The sci-fi thriller Embryo is one of a zillion movies patterned after Mary Shelley’s classic novel Frankenstein, because it’s a cautionary tale about a scientist who pays a terrible price for attempting to create new life. You know the drill: madman makes monster, monster causes havoc, madman and monster meet in a final confrontation. Yet Embryo imprudently alters the familiar formula by adding a love story, which drains energy from the middle of the story. For a good 40 minutes, viewers are subjected to repetitive sequences of the scientist bonding with his creation—and, as every good dramatist knows, there’s nothing more destructive to narrative momentum than characters getting along. So, while Embryo isn’t awful, it’s not the lean-and-mean shocker it could and should have been.

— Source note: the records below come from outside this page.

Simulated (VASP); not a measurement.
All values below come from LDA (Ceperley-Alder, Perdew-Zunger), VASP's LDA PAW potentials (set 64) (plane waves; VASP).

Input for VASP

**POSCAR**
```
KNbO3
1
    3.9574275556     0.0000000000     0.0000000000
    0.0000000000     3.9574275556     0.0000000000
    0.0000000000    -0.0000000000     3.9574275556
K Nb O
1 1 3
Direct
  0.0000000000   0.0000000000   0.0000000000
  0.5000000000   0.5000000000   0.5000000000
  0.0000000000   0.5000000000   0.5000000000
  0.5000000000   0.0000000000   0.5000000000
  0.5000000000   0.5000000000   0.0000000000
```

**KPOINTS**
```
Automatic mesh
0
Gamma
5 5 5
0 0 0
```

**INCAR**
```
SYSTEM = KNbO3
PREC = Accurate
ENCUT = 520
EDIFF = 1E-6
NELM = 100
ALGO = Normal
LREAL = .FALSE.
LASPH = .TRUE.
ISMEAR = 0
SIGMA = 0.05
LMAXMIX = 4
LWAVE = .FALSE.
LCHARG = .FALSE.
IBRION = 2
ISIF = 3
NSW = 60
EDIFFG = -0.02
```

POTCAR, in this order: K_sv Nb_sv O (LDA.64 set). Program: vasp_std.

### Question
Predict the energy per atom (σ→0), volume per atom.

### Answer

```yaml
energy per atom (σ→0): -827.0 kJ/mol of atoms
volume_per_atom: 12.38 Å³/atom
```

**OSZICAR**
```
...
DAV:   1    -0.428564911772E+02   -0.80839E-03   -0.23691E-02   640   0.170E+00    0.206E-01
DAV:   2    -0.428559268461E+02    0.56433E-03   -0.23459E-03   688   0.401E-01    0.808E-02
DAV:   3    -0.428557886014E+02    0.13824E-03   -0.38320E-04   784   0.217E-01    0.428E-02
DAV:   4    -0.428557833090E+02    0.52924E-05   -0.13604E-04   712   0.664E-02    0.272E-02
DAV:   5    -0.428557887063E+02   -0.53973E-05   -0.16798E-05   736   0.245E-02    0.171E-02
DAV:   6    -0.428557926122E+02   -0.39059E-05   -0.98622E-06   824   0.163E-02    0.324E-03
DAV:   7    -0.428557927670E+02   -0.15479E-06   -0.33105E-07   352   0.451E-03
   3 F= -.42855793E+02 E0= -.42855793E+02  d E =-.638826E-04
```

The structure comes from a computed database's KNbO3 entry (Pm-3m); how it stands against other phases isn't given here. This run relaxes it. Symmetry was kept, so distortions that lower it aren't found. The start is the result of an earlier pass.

Rock Hudson stars as Dr. Paul Holliston, a widower who specializes in the use of chemicals to stimulate fetal development. After successfully experimenting on a dog fetus, which matures to adulthood in the space of a few days, Paul repeats the experiment on a human embryo. Thus he begets Victoria (Barbara Carrera), a beautiful young woman who grows from fetus to twentysomething in the space of a month. Once Paul arrests her rapid growth, he educates her and introduces her to the world, concealing the secret of her birth from everyone except Victoria. Predictably, the two develop feelings for each other, and Paul happily satiates Victoria’s curiosity about sex. (As if you couldn’t have guessed, she’s hot.) Unbeknownst to Paul, however, the dog he created develops violent tendencies—so when Victoria discovers she possesses built-in abnormalities that might prove fatal, it’s no surprise that she goes on a rampage. (Paul’s inability to recognize danger signs is one of the movie’s biggest logical lapses.)
As directed by skillful journeyman Ralph Nelson, Embryo is okay on a scene-by-scene basis; among other things, Nelson does a fine job of turning Paul’s lab into a forbidding place simply by using shadows. But on a macro level, Embryo falls apart. Subplots are handled poorly, with plot twists overly telegraphed and rich veins left unexplored. Leading lady Carrera’s performance is another weakness—appearing in one of her first movies, she’s pretty but unconvincing. (Hudson is merely okay, hitting his marks with crisp professionalism.) It’s tempting to say that Embryo is ripe fodder for a remake, since a more exciting version of the story is easily envisioned, but it’s also possible that this middling interpretation is as strong a treatment as the hokey premise deserves.